Books written by theoreticians can sometimes be helpful when you are trying to learn information about a new area of mission or ministry. However, when wanting advice on how to evaluate and improve upon an existing area of ministry, the careful thoughts and experience of the practitioner is the greater need. In Sunday School That Really Excels, (Kregel, 2013) author Steve Parr has sought insight from exactly that source – a group of practitioners.
What makes this book even more unique is that it shares the stories of multiple kinds of churches that used Sunday School to help them excel in ministry. Often, Pastors will read of another church who utilized a certain program or strategy and saw great success, and decide they must implement the same ministry in the same way in their own ministry. The problem is, those same pastors often fail to take into account the context, size, and setting of the successful church, not realizing that the particular program might not work to the same degree or in the same way in their church’s own ministry context.
There would hardly be a church for whom this book is not helpful. Paar has sought the insights and counsel of those who have not only thought about making Sunday School excel, but who have actually lead a Sunday School ministry to excel. And, the “experts” chosen for this book are from a variety of church contexts – rural churches and urban churches; small churches and large churches; established churches and new churches.
Some people may be wondering if a book on excelling in/through Sunday School ministry is already outdated in our contemporary culture of “small groups” and “organic discipleship.” Can Sunday school really be effective today? Perhaps it is the case, as I have often heard quipped, “It is not that Sunday school doesn’t work. It is that we have stopped working Sunday school.” As Allan Taylor (also a practitioner – Minister of Education at FBC Woodstock, GA) says in the foreward, “I am afraid we have fallen in love with our rhetoric about Sunday school more than excelling at Sunday school.”

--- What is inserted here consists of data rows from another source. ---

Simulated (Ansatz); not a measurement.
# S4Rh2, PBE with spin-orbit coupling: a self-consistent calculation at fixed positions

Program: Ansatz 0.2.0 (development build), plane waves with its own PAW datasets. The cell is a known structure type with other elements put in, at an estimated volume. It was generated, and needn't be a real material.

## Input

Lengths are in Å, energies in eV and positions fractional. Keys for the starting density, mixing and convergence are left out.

While this book would be most helpful for Pastors and Ministers of Education, it could certainly be helpful for Sunday School Directors, teachers and other leaders as well, perhaps as a part of Sunday School leadership training. Hearing the success stories from practitioners in similar church contexts could certainly serve as a motivating factor for local church leaders.
I was a bit surprised, but thankful, that there was a chapter (Chapter 13 – “Excels in Transitioning to Small Groups”) in this book on excelling in Sunday School that dealt with transitioning a church from a Sunday School ministry to a ministry of small groups. This will certainly not be the best option for many churches with a strongly established Sunday School ministry. However, it is certainly helpful to provide counsel to those who may be considering such a ministry shift, based on their own church context and needs. The chapter included not only information on how and why such a transition may be appropriate, but also the very needed warnings about taking time, communicating clearly and often, and leading the people through such a transition.
This book is worth the money, even if you only read the chapters that are most similar to your own ministry context. I did, however, find the other chapters interesting and helpful as well. I will likely get Paar’s other books in this series for further study and evaluation: Sunday School That Really Works and Sunday School That Really Responds.
FTC disclaimer: I received this book for free in exchange for an unbiased review.